ML Kit face detector processing time grows with every image

245 Views Asked by At

I am writing an android app that reads RTSP stream and sends images to ML Kit's FaceDetector. I used rtsp-client-android library and modified it in a way so that it does not render image onto its custom RTSPSurfaceView, but rather puts images into a BlockingQueue in a VIdeoDecodeThread class.

package com.alexvas.rtsp.codec

import android.graphics.Bitmap
import android.graphics.BitmapFactory
import android.graphics.ImageFormat
import android.graphics.Rect
import android.graphics.YuvImage
import android.media.Image
import android.media.MediaCodec
import android.media.MediaCodec.OnFrameRenderedListener
import android.media.MediaCodecInfo
import android.media.MediaFormat
import android.util.Log
import android.util.Log.VERBOSE
import com.google.android.exoplayer2.util.Util
import com.google.mlkit.vision.common.InputImage
import java.io.ByteArrayOutputStream
import java.io.IOException
import java.nio.ByteBuffer
import java.util.concurrent.ArrayBlockingQueue
import java.util.concurrent.TimeUnit
import java.util.concurrent.atomic.AtomicBoolean


class VideoDecodeThread (
        private val mimeType: String,
        private val width: Int,
        private val height: Int,
        private val videoFrameQueue: FrameQueue,
        private val onFrameRenderedListener: OnFrameRenderedListener) : Thread() {

    private var exitFlag: AtomicBoolean = AtomicBoolean(false)
    var videoQueue : ArrayBlockingQueue<Bitmap> = ArrayBlockingQueue(60)
    lateinit var bitmap : Bitmap
    val options = BitmapFactory.Options().apply {
        // Set your desired options here
        inJustDecodeBounds = true
    }

    fun stopAsync() {
        if (DEBUG) Log.v(TAG, "stopAsync()")
        exitFlag.set(true)
        // Wake up sleep() code
        interrupt()
    }




    private fun getDecoderSafeWidthHeight(decoder: MediaCodec): Pair<Int, Int> {
        val capabilities = decoder.codecInfo.getCapabilitiesForType(mimeType).videoCapabilities
        return if (capabilities.isSizeSupported(width, height)) {
            Pair(width, height)
        } else {
            val widthAlignment = capabilities.widthAlignment
            val heightAlignment = capabilities.heightAlignment
            Pair(
                Util.ceilDivide(width, widthAlignment) * widthAlignment,
                Util.ceilDivide(height, heightAlignment) * heightAlignment)
        }
    }

    override fun run() {
        if (DEBUG) Log.d(TAG, "$name started")

        try {
            val decoder = MediaCodec.createDecoderByType(mimeType)
            val widthHeight = getDecoderSafeWidthHeight(decoder)
            val format = MediaFormat.createVideoFormat(mimeType, widthHeight.first, widthHeight.second)
            //val codecImageFormat = getImageFormatFromCodecType(mime);

            decoder.setOnFrameRenderedListener(onFrameRenderedListener, null)

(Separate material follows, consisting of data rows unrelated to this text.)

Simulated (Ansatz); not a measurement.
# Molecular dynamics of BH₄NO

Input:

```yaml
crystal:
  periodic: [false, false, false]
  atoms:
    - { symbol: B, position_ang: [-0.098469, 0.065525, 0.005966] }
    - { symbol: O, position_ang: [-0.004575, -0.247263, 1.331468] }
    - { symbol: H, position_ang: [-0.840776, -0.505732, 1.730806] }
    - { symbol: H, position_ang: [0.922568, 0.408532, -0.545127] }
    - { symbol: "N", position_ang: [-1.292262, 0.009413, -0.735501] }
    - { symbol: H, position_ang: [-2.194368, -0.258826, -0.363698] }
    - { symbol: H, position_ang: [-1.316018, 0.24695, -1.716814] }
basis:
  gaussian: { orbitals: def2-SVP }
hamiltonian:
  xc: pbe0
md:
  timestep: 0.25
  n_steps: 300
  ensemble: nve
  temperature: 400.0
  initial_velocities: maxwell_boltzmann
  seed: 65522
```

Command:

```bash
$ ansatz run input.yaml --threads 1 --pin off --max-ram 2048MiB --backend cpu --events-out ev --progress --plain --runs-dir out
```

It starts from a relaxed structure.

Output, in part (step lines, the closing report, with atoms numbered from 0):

            if (DEBUG) Log.d(TAG, "Configuring surface ${widthHeight.first}x${widthHeight.second} w/ '$mimeType', max instances: ${decoder.codecInfo.getCapabilitiesForType(mimeType).maxSupportedInstances}")
            decoder.configure(format, null, null, 0)

            decoder.start()
            if (DEBUG) Log.d(TAG, "Started surface decoder")

            val bufferInfo = MediaCodec.BufferInfo()
            // Main loop
            while (!exitFlag.get()) {
                val inIndex: Int = decoder.dequeueInputBuffer(DEQUEUE_INPUT_TIMEOUT_US)
                if (inIndex >= 0) {
                    // fill inputBuffers[inputBufferIndex] with valid data
                    val byteBuffer: ByteBuffer? = decoder.getInputBuffer(inIndex)
                    byteBuffer?.rewind()
                    // Preventing BufferOverflowException
                    // if (length > byteBuffer.limit()) throw DecoderFatalException("Error")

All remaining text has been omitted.